Back in his brassy early days, Darrell Waltrip was the scratch on NASCAR’s vinyl record. He was the hair down its collar at the barbershop, the static on its radio, the drip in its kitchen sink.
In an era when other drivers tended to kowtow and toe the line, DW mischievously delighted in giving NASCAR an occasional wedgie. He was racing’s Bart Simpson. Nobody other than Darrell would have dared refer to NASCAR’s formidable founder Bill France Sr. as “our Great White Father in Daytona.”
Waltrip likewise delighted in getting the goat of his competitors, challenging the Old Guard, making himself a gadfly around the garage. Rival Cale Yarborough nicknamed him “Jaws.” Others called him a lot worse.
In 1973, Waltrip was denied the subjective Rookie of the Year Award due to his sandpaper personality. He was clearly a more talented rookie than recipient Lennie Pond, a journeyman driver who never made ripples on NASCAR’s pond. But while he was a terror on the track, DW lost the congeniality portion of the rookie competition.
Fast-forward almost four decades, and there was reason to suspect that Waltrip was getting similar cold-shoulder treatment by the NASCAR Hall of Fame. He wasn’t included in the inaugural class. He was left out in the second class.
But finally, in the spring, Waltrip was included among the third round of inductees.
With the possible exception of Dale Earnhardt, nobody in the sport’s modern era has contributed more on and off the track than Waltrip. He not only won three Cup championships and 84 races — tied for third all-time — he was in the forefront at a critical juncture when TV was just starting to take notice of stock-car racing. Glib, smooth and entertaining, Waltrip was the perfect person at the perfect time to usher NASCAR into the nation’s living room.
Richard Petty is arguably the sport’s all-time fan favorite, but the majority of Petty’s fans back in the day already were confirmed racing fans. Waltrip introduced the sport to a whole new legion of viewers who’d never had the least interest in watching cars run in circles.

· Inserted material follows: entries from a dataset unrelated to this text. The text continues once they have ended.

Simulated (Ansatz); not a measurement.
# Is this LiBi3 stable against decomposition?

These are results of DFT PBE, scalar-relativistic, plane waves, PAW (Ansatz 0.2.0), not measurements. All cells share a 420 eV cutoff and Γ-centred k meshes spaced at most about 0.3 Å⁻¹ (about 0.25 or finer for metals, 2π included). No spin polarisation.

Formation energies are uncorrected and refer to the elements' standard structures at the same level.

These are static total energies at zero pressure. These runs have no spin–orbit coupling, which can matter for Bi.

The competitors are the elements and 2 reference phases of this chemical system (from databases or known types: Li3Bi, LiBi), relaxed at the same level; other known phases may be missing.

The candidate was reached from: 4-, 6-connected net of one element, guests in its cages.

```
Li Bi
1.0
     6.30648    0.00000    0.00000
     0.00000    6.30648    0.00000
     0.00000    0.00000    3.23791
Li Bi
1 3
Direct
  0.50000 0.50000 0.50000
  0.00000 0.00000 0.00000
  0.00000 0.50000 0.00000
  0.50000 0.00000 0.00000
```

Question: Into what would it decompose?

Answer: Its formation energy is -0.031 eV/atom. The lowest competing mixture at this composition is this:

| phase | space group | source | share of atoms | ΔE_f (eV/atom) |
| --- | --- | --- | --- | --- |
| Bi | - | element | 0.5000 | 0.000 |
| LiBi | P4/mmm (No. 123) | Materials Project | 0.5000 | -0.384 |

Back then there existed a stereotyped notion about stock car racers: They were semi-reformed moonshine runners, knuckle-skinned bumpkins with bad hygiene and bad habits. Suddenly there was DW with his stylish haircut, golf-pro wardrobe and polished persona, witty and articulate, pontificating before the cameras like Johnny Carson. Perhaps more than any single person, Waltrip altered the public perception of stock-car racing.
It wasn’t all charm and grace. Waltrip had an edge. He didn’t hesitate to stir the pot, as he called it, gouging at his competitors and nipping at NASCAR’s heels. He could be brash, loud and cocky.
But that anti-authority swagger played well during that period, and lots of fans found it appealing. He was the sport’s resident rebel, James Dean on asphalt, constantly being called into the principal’s office. Waltrip was a hard itch for NASCAR to scratch, but he attracted attention, stirred interest, inflamed passions and drew flocks of fans.
That was nothing new for DW. He’d been doing the same thing for years at Fairgrounds Speedway before catapulting into NASCAR’s big leagues and taking the national stage.
Waltrip moved to Franklin from Owensboro, Ky., in the late 1960s. He made the move to be closer to the fairgrounds, the center of the regional racing universe. In those days Nashville was second only to Daytona as the place to race, and DW wanted to be in the thick of the action.
Here, he was flashy and flamboyant, running his mouth as fast as his motor, and the fans and the press couldn’t get enough of him. Racing against colorful characters with names like Coo Coo, Flookie, Paddlefoot and Fat Boy, Waltrip was king of the road.
Waltrip played the media like a Stradivarius. He used it to rile rivals and, in the process, kept the track’s turnstiles twirling. Promoter Bill Donoho proclaimed Waltrip the greatest draw in the history of racing. And when he made his move to the big time, he took his act with him. Instead of challenging Coo Coo, Flookie and Fat Boy, he started getting under the skin of Richard Petty, Cale Yarborough and Bobby Allison — and, of course, NASCAR.
There was method to his madness. Waltrip knew controversy was the way to get attention. Everywhere he went, DW was the driver fans loved to loathe. He drew big crowds, but they were hostile. Old-time fans didn’t appreciate him tweaking such favorites as Petty and Allison.
Beneath the bluff and bluster, though, Waltrip is a deep and sensitive sort. The slings and arrows stung. After a hard crash at Charlotte Motor Speedway that left him dazed and semi-conscious, Waltrip heard the crowd cheering as he was placed on a gurney and loaded into an ambulance. He realized he’d created a monster, so DW eased up on the vinegar and set about mending fences and polishing his image.
Gradually, Waltrip won over the fans. By the time he ran his final Cup race at Atlanta in the fall of 2000, Waltrip was one of the sport’s most popular personalities.
Today that popularity continues to grow through his national exposure as a TV commentator (although some fans grump that his trademark “Boogity Boogity” at the start of each race tends to grate). Still, there’s no denying his influence on the sport.
Few have raced better, and none with more flair and flamboyance than DW, now 64 and smoother with age. It’s been a long time coming, but Waltrip finally is getting his due. He’s going into the NASCAR Hall of Fame. Like the sport itself, it will benefit from his presence.